Solving a differential equation involving the square of the derivative
You could differentiate to make a second-order equation without square root problems. Actually, it moves the square trouble to the initial conditions, but that is easier to solve.
foo = D[r'[λ]^2 == 1 - L^2/r[λ]^2*(1 - 1/r[λ]), λ] /. Equal -> Subtract // FactorList
(* {{-1, 1}, {r[λ], -4}, {r'[λ], 1}, {-3 L^2 + 2 L^2 r[λ] - 2 r[λ]^4 (r^′′)[λ], 1}} *)
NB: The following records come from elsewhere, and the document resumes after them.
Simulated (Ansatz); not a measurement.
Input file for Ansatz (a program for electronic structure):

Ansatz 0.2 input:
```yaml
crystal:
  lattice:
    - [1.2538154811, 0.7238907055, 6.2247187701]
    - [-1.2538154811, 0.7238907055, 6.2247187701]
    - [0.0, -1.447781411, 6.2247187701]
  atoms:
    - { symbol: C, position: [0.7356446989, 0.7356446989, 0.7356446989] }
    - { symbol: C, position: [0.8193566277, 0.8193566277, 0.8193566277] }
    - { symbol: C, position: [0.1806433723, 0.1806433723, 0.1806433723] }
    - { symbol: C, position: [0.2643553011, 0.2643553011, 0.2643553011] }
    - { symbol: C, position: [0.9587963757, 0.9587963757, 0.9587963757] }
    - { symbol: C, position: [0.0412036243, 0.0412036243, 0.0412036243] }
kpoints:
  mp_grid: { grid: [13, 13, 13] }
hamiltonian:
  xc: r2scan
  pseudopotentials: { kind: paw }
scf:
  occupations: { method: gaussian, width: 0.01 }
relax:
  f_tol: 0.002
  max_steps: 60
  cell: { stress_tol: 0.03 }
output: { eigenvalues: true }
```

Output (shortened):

ode = foo[[-1, 1]] == 0 (* pick the right equation by inspection *)
(* -3 L^2 + 2 L^2 r[λ] - 2 r[λ]^4 (r'')[λ] == 0 *)
icsALL = Solve[{r'[λ]^2 == 1 - L^2/r[λ]^2*(1 - 1/r[λ]), r[0] == 1000} /. λ -> 0,
{r[0], r'[0]}]
(*
{{r[0] -> 1000,
r'[0] -> -(Sqrt[1000000000 - 999 L^2]/(10000 Sqrt[10]))}, (* negative radical *)
{r[0] -> 1000,
r'[0] -> Sqrt[1000000000 - 999 L^2]/(10000 Sqrt[10])}} (* positive radical *)
*)
ics = {r[0], r'[0]} == ({r[0], r'[0]} /. First@icsALL); (* pick negative solution *)
soln = ParametricNDSolve[
{ode, ics},
r, {λ, 0, 2000}, {L}];
Plot[r[30][λ] /. soln, {λ, 0, 2000}]
As I remarked in earlier comments, this problem can be solved symbolically, although with more difficulty than I had anticipated. The differential equation is given by
r'[λ]^2 == 1 - L^2/r[λ]^2*(1 - 1/r[λ])
which can be rewritten as
Simplify /@ %
(* r'[λ]^2 == (L^2 - L^2 r[λ] + r[λ]^3)/r[λ]^3 *)
It is useful to examine the turning points of this ODE, given by
(L^2 - L^2 r[λ] + r[λ]^3)/r[λ]^3 == 0
Although Solve can handle this equation easily, it is more compact to express the turning points as Root[L^2 - L^2 #1 + #1^3 &, n], where n is 1, 2, or 3. Plotting these roots then gives
Plot[Evaluate@Table[Root[L^2 - L^2 # + #^3 &, n], {n, 3}], {L, 0, 10}, AxesLabel -> {r, L}]
Clearly, the upper (green) turning point curve is desired. It has a lower limit of {L -> (3 Sqrt[3])/2, r -> 3/2}.
Because the ODE itself represents two first order autonomous equations, either can be solved by direct integration.
ss = Integrate[1/Sqrt[1 - L^2/r^2*(1 - 1/r)], r]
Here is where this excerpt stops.